Little Blue got a haircut yesterday. With his hair grown out a bit, he looks more babyish, I guess because of his adorable curls. But now, all trimmed up neat and tidy, he's still totally adorable but looks like a little boy, a child, instead of a toddler or baby. This is accentuated by the fact that he has lost much of his baby fat that rounded out his cheeks and chin. His slender face makes him look older, more grown up. I am at once charmed and dismayed by this transformation. His maturing is of course delightful, accompanied as it is by an expanded vocabulary, more refined sense of humor and of compassion, and more willingness to focus and play interactively with us. At the same time, though, these developments signal the end of his babyhood, and brings into sharp focus that should we decide not to have any more children, we will never see these precious days again. It's a choice that looms over us in the background, a shadowy corner in our bright happy days that we try not to think about, but the time to decide draws ever nearer. Every time we discuss it I seem to have changed sides in the debate.

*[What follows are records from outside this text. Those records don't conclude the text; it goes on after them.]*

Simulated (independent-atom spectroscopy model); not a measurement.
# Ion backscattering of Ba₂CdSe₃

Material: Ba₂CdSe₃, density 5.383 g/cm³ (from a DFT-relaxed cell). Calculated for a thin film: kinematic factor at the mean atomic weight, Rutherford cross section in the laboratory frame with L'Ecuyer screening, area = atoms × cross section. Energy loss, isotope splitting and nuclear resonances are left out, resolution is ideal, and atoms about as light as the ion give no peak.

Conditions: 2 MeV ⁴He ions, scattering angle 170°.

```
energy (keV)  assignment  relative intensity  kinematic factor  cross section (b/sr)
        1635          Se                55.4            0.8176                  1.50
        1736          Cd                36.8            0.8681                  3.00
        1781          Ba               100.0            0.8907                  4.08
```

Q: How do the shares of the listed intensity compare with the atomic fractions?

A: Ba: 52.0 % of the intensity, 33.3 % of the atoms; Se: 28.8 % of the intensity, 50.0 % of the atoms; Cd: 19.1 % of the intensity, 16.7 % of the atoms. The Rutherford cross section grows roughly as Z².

Then there is the kitty issue. Guen, nicknamed Little Girl, has never had a very high opinion of our human offspring. In the beginning, he was like part of the furniture, just another warm, cuddly squishy thing in our laps to lay down on. A few scoops and swats that sent her flying soon disabused her of that misconception and firmly implanted its terrible replacement ideology: the human child was an evil usurper who robbed her of our affections and should be hunted down and maimed at any available opportunity. Forced separations, time outs, begging, scolding, and swatting have not been able to uproot her foul outlook. Little Girl has taken up the habit of coaxing the child to play, then suddenly springing up to bite him. Little Blue has, through his amazing observational powers, quickly learned the fine art of scolding. Once bitten, he alternates between his two favorite behavioral responses: run and tattle to get kitty in trouble, or shortcut to chasing kitty down and scolding her himself, shouting "No no! Bad ditty! NO BITE!" and pointing his righteous finger of accusation in her face. Which she, of course, bites. For most people it is obvious that the cat has got to go. She's misbehaving, resists rehabilitation and shows no signs of improving in the future. She has even resorted to spiteful acts of urination on occasion. But for us, who adopted her as a kitten in the aftermath of the heartwrenching proclamation that we would not be able to have children, Little Girl is more daughter than pet, and the prospect of giving her away even to the best of homes is almost unbearable. We feel responsible for her unhappiness and her bad behavior, and it's hard to tell whether letting her go would only be a worse punishment or a welcome relief for her.
And so we delay, in both cases. There is still a two or maybe as much as three year window of opportunity within which we could decide to have another baby. And the days with kitty just seem to slip by, and not all of them are marred by incidents of biting or bad behaviors. We tell ourselves to watch a little closer, and we tell Little Blue not to play with the grumpy kitty, and try to believe that if we can just get through these toddler years, Little Blue will be wiser to kitty's body language and less interested in her, too. Maybe then we won't have to think about giving her up at all.